How to Customize Mechanical Keyboards with Clicky Switches

March 11, 2024

Do you know that you can easily replace the switches on your mechanical keyboard with clicky ones to give you a customized typing experience? Do you know you can replace stock keycaps with bespoke ones?

A mechanical keyboard is a great modding platform. You can easily customize your very own mechanical keyboard to suit your preferences and needs. With clicky switches, you'll enjoy a satisfying tactile response and a unique clicky sound with every key press.

Customizing an electronic device can seem overwhelming. But don't fret, I'm here to guide you. 

What Are Clicky Mechanical Switches And How They Work

Clicky switches are among the most common types of mechanical keyboard switches in the market. They create a distinct audible click sound when you press and release each key. This clicky sound provides users with tactile and audible feedback, which indicates that the keypress has been registered. Here's how clicky mechanical switches work:

  1. Actuation Mechanism: Clicky switches, like other mechanical switches, have an actuation mechanism that registers a keypress. When a key is pressed, two metal contacts touch each other. This completes an electrical circuit, which sends a signal to the computer. The computer then interprets the signal and displays it as a character---or an action---on the computer screen. 
  2. Tactile Mechanism: Clicky switches have a tactile mechanism called a leaf that creates a noticeable bump in the keypress. This mechanism provides tactile feedback to the user, allowing them to feel when the key has reached the actuation point.
  3. Click Mechanism: An additional leaf mechanism within the switch generates the clicking sound. This mechanism involves a small, spring-loaded component that produces an audible click during both the keypress and the key's return to its original position.
  4. Reset Point: After the keypress, the key returns to its original position for the switch to reset, ready for the next press.
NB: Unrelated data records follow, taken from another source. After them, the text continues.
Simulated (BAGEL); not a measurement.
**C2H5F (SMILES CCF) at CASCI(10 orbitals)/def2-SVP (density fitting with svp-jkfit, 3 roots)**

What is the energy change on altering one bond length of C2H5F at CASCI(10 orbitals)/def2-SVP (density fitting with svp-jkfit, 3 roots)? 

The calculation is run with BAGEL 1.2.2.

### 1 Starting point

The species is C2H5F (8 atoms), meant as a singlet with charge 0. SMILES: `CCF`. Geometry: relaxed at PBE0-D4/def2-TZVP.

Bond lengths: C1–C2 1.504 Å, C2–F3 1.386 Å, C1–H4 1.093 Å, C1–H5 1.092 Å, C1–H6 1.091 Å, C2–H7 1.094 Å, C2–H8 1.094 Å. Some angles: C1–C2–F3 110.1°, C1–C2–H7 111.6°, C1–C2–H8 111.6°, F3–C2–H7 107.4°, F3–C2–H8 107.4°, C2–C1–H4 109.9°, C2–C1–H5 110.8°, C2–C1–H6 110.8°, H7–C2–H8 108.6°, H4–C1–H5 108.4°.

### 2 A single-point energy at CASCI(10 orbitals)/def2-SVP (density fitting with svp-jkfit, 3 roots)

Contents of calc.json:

Some popular examples of clicky switches include Cherry MX Blue, Cherry MX Green, Razer Green, and Outemu Blue.

Clicky switches are commonly used by typists who enjoy the sensory feedback and by individuals who like the satisfying audible click during when using the keyboard. However, the clicking sound may be disruptive in quiet environments or shared spaces.

Step-by-Step Guide to Installing Clicky Switches

a man removing keycaps from his mechanical keyboard

Are you ready to install clicky switches in your mechanical keyboard and experience a whole new world of feeling and sounds while you type? Here's a step-by-step guide. Note that this is a general guide. The process may vary depending on the specific keyboard design, brand, and switch model. 

You Would Need:

  • Clicky mechanical switches
  • Keycap puller
  • Screwdriver
  • Soldering iron and solder 
  • Desoldering pump or desoldering wick (if replacing existing switches)

Steps:

  1. Prepare Your Workspace: Find a clean and well-lit workspace with enough room to disassemble and work on your keyboard.
  2. Remove Keycaps: Use a keycap puller to remove the keycaps from the existing switches. Gently pull each keycap straight up to avoid damaging the keycap stems.
  3. Open the Keyboard Case: If your keyboard has a removable top plate or case, use a screwdriver to open it. Some keyboards may have screws hidden under rubber feet or labels, so check carefully.
  4. Identify Switches That Need To Be Replaced: Identify the switches that need replacing---whether it would be the entire set or just some switches. 
  5. Remove Existing Switches: Once the solder is removed, carefully use a soldering iron to desolder and remove the existing switches. Use a desoldering pump or desoldering wick to remove the solder from the switch's leads. Pull the switches out or use a desoldering tool.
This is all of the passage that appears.